Tuesday, June 07, 2005

ugh.

looking back through the titles of my past (sparse) posts is a mite depressing. i can't promise that this one will be any less so, but whatever. the last week or so has been incredibly full and finding melinda extremely distracted. this is bad, as she has not one but three exams in the next week. and has to move. yikes.

for the amount that i've been dicking around, i am feeling remarkably prepared (which is to say, not really prepared, but also not in a state of utter panic). it may perhaps just be the overwhelming relief i feel at the eminent arrival of the end of this school year. this should not be interpreted to mean that i haven't enjoyed myself--i have, immensely. i have done a vast amount of introspection and i think have grown. (blah, sounds cheesy, but nonetheless true. i am definitely less scared of people than i was at this time last year, and that's progress). and have met some awesome folks. you know, all the usual life-changing foolery that comes along with any intensive schooling experience. but the fact remains that i am TIRED. my brain is full, and it's difficult for me to make it hold any more. (i shudder to think about what it's like at other schools where the school year is shorter but they have 8 HOURS OF LECTURE PER DAY. those poor, poor students. they must be unable to form complete sentences the vast majority of the time.)

eh. i seem to have forgotten where this was going, in the same sort of way that i've forgotten my wallet, keys, binder containing everything there is to know about this course section, water bottle, and almost anything else you could name at some point during the last 3 days.

i had a good night though, to conclude a rather lousy day. i woke up in a fairly bad mood which progressed throughout the morning, vacillating between extreme grumpiness, despair, and torpor. and a tetanus shot. somehow, though, i made it over the 4 pm hump, bought a shitload of good, cheap produce, had a pleasant solid dinner, and then studied in my personal library (aka the w.h. starbucks*) until it closed--3 and almost 1/2 hours of productivity. i am going to have to repeat this experiment.

and now i'm drinking italian hot lemon beverage with some quality bourbon and going to bed.
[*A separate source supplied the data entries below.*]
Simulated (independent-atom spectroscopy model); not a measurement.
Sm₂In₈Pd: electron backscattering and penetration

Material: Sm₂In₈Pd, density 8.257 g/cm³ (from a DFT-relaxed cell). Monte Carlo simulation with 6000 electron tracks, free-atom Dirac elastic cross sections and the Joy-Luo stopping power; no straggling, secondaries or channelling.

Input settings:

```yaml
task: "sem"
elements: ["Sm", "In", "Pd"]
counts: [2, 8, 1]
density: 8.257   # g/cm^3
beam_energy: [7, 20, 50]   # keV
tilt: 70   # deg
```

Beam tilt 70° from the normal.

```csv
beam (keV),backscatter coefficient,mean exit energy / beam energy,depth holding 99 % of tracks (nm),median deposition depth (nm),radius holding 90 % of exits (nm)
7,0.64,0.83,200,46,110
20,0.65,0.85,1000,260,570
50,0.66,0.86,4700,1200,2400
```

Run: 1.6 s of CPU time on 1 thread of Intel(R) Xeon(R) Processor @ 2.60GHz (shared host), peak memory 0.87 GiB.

*so, yeah, starbucks. i know it's the evil empire, but i justify it thusly:
1. i buy the cheapest thing on the menu, a small coffee, so i am not giving them much of my (or rather, your, as it's all govt loans) hard-earned lettuce.
2. i occupy real estate in the coffee shop for hours at a time studying (and go to starbucks exclusively when studying or peeing, never if i just want a cup o' joe) and would feel guilty doing that at an independent, neighborhood place where i'd be blocking seats for potential customers. at starbucks, no one gives a shit--not me, not the employees, not the other customers. this same principal applies for bringing and eating my own damn food in house.
3. starbucks, for its numerous faults, is good to their employees unlike MANY other large, profitable enterprises and i can support that. and i try to tip well.